DON’T give up on TT, implored Minister of National Security Start Young, speaking publicly on Tuesday after eight murders within 48 hours including playwright/actor Raymond Choo Kong.
At the launch of the Barataria Community Library, Young picked up on the nation’s angst, particularly over Choo King.
“To those out there, don’t go into despair and lose hope.”
Asked if Government would bring a state of emergency (SOE) against crime, he replied, “No. Absolutely not.” He said not even any limited SOE could be called in certain areas. “That doesn’t exist.”
Young refuted Opposition claims that TT had the world’s sixth worst murder rate, saying the web-site cited by Caroni Central MP Dr Bhoendradatt Tewarie was bogus and a social media experiment by a Swede. “Check your facts first!” he urged, hitting the “disheartening and disingenuous” claims.
“I’m not saying we don’t have issues with crime but we certainly aren’t anywhere near that what is being suggested.”
Asked what is next, he said pressure can curb crime but must be sustained.
“We could very soon look forward to some changes in the police service, to better use the resources we have.” He expected much from new joint patrols between soldiers and police. “We have also been gathering a lot more intelligence.” He said anti-gang legislation should yield results by month-end.
“Again, I’m asking the citizens to put pressure on the politicians to support what we are doing with amendments to the Firearms Bill. It is a deterrent.”
He said citizens support his view on punishing gunmen with prison for a second offence. “For a third offence it is life imprisonment. That is going to make people stop in their tracks.”
Saying Police Commissioner Gary Griffith knows who are the gang hit men, Young said, “Once there’s a murder, we’ll just pull in the shooters.”
He scoffed at the UNC’s crime plans espoused on Monday night.
"While the UNC was in office criminals got public contracts, while the SOE was a complete waste of time, costing taxpayers millions of dollars."
Speaking of an initiative to introduce libraries into TT prisons, Young said books in prisons could help inmate rehabilitation.
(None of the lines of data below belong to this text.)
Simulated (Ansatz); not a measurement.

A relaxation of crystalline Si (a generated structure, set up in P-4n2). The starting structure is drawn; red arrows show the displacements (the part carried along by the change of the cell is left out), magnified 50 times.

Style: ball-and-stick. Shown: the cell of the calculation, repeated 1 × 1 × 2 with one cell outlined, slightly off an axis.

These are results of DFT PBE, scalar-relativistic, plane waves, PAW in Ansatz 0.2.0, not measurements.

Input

“Books are just one of the tools. There is no 'one solution' for crime or rehabilitation.” Journalist Debbie Jacob will co-ordinate the prison book system, he said. Young said he recently got Cabinet’s nod for more prison psychologists, even as people like Vision on Mission's Wayne Chance did great work.
Lamenting eight murders in 24 hours, Young promised several initiatives listed by the Police Commissioner. There are some we can’t speak about otherwise we’d lose the effectiveness of them.”